Received: November 8, 2025; Accepted: November 11, 2025; Published: 2025-12-30
Economic and policy analysis of technology uptake for the smart management of agricultural systems
1 Department of Agricultural and Food Sciences, Alma Mater Studiorum - University of Bologna, Bologna, Italy
2 Department of Food and Drug, University of Parma, Parma, Italy
Index
Presentation of the Special Issue
Cross-cutting insights and policy implications
Acknowledgements
This special issue of Bio-based and Applied Economics “Economic and policy analysis of technology uptake for the smart management of agricultural systems” stems from the growing diffusion of innovative digital technologies as strategic solutions for the development of the agricultural sector.
Agriculture is undergoing a profound transformation thanks to the integration of new technologies (Vishnoi and Goel, 2024; Aijaz et al., 2025), with a view to the sustainable development of the sector (Norman and MacDonald, 2004; Nica et al., 2025). The combined economic and environmental benefits of technology adoption in agriculture are widely recognized in the literature (Giorgio et al., 2024; Papadopoulos et al., 2025). To illustrate, technologies in agriculture help address current interconnected challenges related to productivity, cost reduction, agri-food safety, natural resource conservation, animal welfare, worker safety, and, more generally, the achievement of sustainable development goals (Castillo-Díaz et al., 2025; Finger, 2023; Basso and Antle, 2020; Musa and Basir, 2022; Sridhar et al., 2023). In this context, technological innovations have enabled significant improvement of various agricultural processes through the introduction of different tools, such as the Internet of Things (IoT), sensors, robotics, drones, blockchain, and artificial intelligence (Sharma and Shivandu, 2024). As discussed by Arraigada and Mac Clay (2025), these tools can either complement traditional technologies (e.g., IoT sensors connected to conventional irrigation systems) or substitute them (e.g., spraying drones replacing a traditional sprayer).
The diffusion of innovative digital tools in agriculture is growing (Shang et al., 2021), but their take up still varies significantly across countries, farm types, and production systems (Eastwood et al., 2019; Rose and Chilvers, 2018; Shepherd et al., 2020). This uneven pattern highlights the need to understand the mechanisms underlying the adoption of these technologies and suggests that digital transformation in agriculture is not just about technology, but also depends on social structures, institutions, and interactions between networks and governance systems (Roberts et al., 2017; Jia, 2021), as well as farmers’ personal attitudes and traits (Deißler et al., 2022).
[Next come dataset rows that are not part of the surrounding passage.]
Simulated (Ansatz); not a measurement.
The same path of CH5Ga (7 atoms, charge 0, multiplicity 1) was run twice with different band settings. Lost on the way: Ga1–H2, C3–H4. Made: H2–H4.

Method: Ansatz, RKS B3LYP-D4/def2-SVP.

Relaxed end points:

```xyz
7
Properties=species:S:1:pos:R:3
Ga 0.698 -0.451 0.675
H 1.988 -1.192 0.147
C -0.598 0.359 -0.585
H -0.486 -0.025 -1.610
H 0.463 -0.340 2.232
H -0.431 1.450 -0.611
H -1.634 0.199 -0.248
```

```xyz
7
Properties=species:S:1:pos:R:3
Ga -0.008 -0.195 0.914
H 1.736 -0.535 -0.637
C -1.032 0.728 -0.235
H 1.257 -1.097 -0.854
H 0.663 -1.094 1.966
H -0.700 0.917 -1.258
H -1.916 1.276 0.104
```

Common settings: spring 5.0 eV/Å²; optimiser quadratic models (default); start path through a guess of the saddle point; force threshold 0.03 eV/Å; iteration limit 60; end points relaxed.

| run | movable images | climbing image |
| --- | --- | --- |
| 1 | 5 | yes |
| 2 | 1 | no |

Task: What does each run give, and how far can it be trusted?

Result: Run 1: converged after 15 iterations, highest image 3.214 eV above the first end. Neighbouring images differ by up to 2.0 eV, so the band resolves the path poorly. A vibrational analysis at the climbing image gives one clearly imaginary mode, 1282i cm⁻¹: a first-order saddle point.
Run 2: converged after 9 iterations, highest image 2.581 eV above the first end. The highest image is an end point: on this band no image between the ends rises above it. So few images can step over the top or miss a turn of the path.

This special issue contributes to the ongoing debate on how digitalization is reshaping agriculture. Combining behavioral theories, such as the theory of planned behavior (Ajzen, 1991), the technology acceptance model (Davis, 1989), and the unified theory of technology acceptance and use (Venkatesh et al., 2012), with economic and policy analyses, the articles examine in detail the factors that help or hinder farmers in adopting new technologies (Maesano et al., 2025; Cozzi et al., 2025; Moussaoui et al., 2025).
Presentation of the Special Issue
The articles collected in this special issue aim to offer a broad and multifaceted view of the dynamics linked to the diffusion of innovative digital technologies in the agricultural sector, considering the behavioral, economic, and political dimensions that influence the intention to adopt them.
Kühnemund and Recke (2025), drawing on the Technology Acceptance Model (TAM) framework, investigate the determinants that drive German pig farmers to introduce AI-based camera systems into livestock production. Their findings indicate that perceived ease of use, openness to innovation, and individual innovativeness are the main factors influencing adoption intention. Concerns about data ownership and privacy, however, play a lesser role in driving behavior. Overall, the authors argue that farmers place significant importance on the reliability and functionality of technology. However, trust and transparency are essential determinants of technology adoption. These findings underscore the importance of user-centered design and clear communication regarding how intelligent technologies are implemented in practice.
Cozzi et al. (2025) conduct a study in the Italian horticultural sector, to analyze the adoption of water-smart technologies. Based on data from a survey of 251 farmers in Italy, using an extended TAM3 framework, the authors find that perceived usefulness and social norms strongly influence adoption intentions. The results also show that ease of use is less influential in driving intentions. Their analysis highlights how social interaction and perceived benefits outweigh usability or socioeconomic characteristics in shaping farmers’ behavior. From this perspective, the findings suggest that participatory and peer-learning environments can serve as effective channels to accelerate the diffusion of innovation. The findings are consistent with those of Sabbagh and Gutierrez (2025) and Kühnemund and Recke (2025), both of which emphasize the key role of social capital in linking technological potential to actual behavioral change.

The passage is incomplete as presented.